A package of more than one dozen bills designed to help communities combat California’s affordable housing crisis was approved by the California Legislature on September 15 and sent to the Governor for his signature.  These bills are the culmination of the Legislature’s “Year of Housing” in which more than one hundred housing proposals were introduced and debated.  The Legislature took several different approaches to the housing dilemma, approving bills to provide more funding for affordable housing development, bills aimed to streamlining of local government approval of housing projects, bills designed to restore local government authority to impose inclusionary housing requirements on private housing developers, and bills strengthening the state’s Anti-NIMBY laws.  Governor Brown is expected to sign at least the three major bills in the package, SB 2, SB 3 and SB 35.

Here is a brief description of the approved housing bills:

SB 2: The Permanent Source.  SB 2 is the long debated legislation that would provide a “permanent source” of funds for affordable housing development through the imposition of a $75 fee on most recorded documents (except for home sales).  The recording fee is expected to generate $200 – $300 million per year for affordable housing.  Half of the funds generated in 2018 would be made available to local governments for updating planning documents and zoning ordinances in order to streamline housing production, and the other half would go to the state for homeless assistance programs.  Beginning in 2019, 70% of the funds would be directly allocated to local governments, by the same formula used for the federal Community Development Block Grant program, for a variety of affordable housing projects and programs, and the other 30% would be used by  the state for farmworker housing, mixed income multifamily housing and other programs.

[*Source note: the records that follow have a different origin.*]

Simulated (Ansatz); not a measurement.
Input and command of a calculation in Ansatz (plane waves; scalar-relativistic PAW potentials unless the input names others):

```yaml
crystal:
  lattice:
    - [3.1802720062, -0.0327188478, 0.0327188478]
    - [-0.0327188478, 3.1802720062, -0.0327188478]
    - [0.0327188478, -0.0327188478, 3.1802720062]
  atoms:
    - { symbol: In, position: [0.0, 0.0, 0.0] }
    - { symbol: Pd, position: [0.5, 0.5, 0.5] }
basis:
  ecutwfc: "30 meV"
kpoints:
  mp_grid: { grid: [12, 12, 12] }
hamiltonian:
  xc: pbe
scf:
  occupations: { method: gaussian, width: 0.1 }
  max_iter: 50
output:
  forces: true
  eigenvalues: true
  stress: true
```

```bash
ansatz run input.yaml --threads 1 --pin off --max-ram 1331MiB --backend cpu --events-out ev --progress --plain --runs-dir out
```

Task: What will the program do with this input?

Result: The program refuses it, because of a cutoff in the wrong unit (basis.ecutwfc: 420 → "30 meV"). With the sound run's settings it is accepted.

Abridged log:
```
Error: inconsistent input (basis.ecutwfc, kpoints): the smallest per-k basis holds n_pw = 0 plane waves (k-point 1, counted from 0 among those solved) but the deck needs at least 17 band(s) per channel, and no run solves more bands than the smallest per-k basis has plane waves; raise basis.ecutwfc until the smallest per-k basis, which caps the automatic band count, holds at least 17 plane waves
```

SB 3: $4 Billion Housing Bond.  This bill would place a bond act on the November 2018 state ballot, with bond proceeds to be used to fund various existing housing programs.  $1.5 billion of the funds would go to the state’s Multifamily Housing Program for affordable housing development loans, $1 billion of the funds would go to the state’s CalVet veteran’s home loan program, with the remainder of the funds allocated for farmworker housing, the CalHome down payment and mortgage assistance program, transit oriented development and infrastructure supporting infill housing.  The last state housing bond (Proposition 1C) was approved in 2006, with those funds long since allocated.

SB 35: Streamlined Approval Process for Housing Projects.  This complex bill creates a streamlined ministerial approval process for applicants for housing developments in communities that have not approved enough housing to keep up with regional fair share housing goals.  Eligible projects do not need to obtain conditional use permits, and can take advantage of lower state-mandated parking standards.  There are numerous requirements and prerequisites to take advantage of the special process: the proposed development must be on an urban infill site, the existing zoning or general plan land use designation must allow residential uses, and the development must not be in the coastal zone, agricultural land, severe fire areas, hazardous waste sites, earthquake zones, flood zones, or other sensitive areas.  A developer taking advantage of the streamlined process must pay prevailing wages and in some cases certify that it will use a “skilled and trained workforce” to complete the project.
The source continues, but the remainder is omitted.